Why Is A Lift Testing Tower Britain’s Youngest Listed Building?
There are few pieces of building technology that are more tested and more scrutinised as passenger lifts, and one of the most important ways of determining their safety can be found in list testing towers.
Ever since Elisha Otis used an axe and his own body to showcase the power of the safety brake, lift testing has been critical and often dramatic, requiring buildings almost as huge and spectacular in scope as the skyscrapers they are set to be installed in.
The very first lift testing tower was constructed by Mr Otis’ eponymous company 17 years after he died in his hometown of Yonkers, New York. However, the tower that is most fascinating and important for British lifts is based in Northampton.
The National Lift Tower was originally completed in 1980 under the name of the Express Lift Tower, designed by Maurice Walton of the architecture firm Stimpson Walton Bond, becoming one of only two in Europe and the only one in the UK.

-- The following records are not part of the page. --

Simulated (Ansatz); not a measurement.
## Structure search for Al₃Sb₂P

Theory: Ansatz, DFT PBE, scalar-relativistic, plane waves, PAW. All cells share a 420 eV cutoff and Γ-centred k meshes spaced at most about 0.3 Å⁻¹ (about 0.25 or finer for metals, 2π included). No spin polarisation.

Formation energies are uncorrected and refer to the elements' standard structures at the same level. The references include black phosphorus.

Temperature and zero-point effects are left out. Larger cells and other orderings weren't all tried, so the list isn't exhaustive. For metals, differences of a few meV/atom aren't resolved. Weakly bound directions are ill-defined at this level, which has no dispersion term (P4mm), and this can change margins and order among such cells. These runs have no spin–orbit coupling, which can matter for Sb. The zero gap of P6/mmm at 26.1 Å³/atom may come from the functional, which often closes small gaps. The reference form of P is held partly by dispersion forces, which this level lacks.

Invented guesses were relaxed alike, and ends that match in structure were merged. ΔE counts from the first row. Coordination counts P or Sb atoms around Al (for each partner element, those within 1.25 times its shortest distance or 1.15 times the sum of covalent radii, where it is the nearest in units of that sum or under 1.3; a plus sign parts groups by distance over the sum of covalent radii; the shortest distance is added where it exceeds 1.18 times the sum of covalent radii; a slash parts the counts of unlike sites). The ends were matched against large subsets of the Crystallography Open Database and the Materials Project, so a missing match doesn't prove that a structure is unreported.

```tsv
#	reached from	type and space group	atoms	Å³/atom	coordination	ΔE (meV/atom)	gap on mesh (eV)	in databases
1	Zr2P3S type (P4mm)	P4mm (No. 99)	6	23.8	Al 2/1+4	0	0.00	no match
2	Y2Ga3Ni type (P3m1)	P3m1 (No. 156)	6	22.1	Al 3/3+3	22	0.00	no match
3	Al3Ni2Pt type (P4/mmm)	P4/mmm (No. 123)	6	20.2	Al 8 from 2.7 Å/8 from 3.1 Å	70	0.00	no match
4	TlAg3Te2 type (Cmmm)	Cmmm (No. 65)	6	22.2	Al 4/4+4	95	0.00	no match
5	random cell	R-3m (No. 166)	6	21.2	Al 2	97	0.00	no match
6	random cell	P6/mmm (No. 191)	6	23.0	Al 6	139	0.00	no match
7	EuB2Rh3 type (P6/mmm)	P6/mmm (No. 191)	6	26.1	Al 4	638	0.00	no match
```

It has six different lift shafts, but one of them was exclusively used by the British Standards Institution for testing lift safety components. The vast majority of lifts built in Britain will have had at least one component tested in Northampton because of this.
However, its primary use as a way to test full lift products for the Express Lift Company was short-lived, as this part of the General Electric Company was bought by Otis, who opted to use their own lift towers in the United States instead.
Even after just 17 years though, the Lift Tower had become a landmark of Northampton, nicknamed the “Northampton lighthouse” by the late Terry Wogan.
Because of this, it became in 1997 the country’s youngest listed building, and had one of the shortest durations between construction and listed status. It has since become used not only for lift component testing but drainage testing and even abseiling.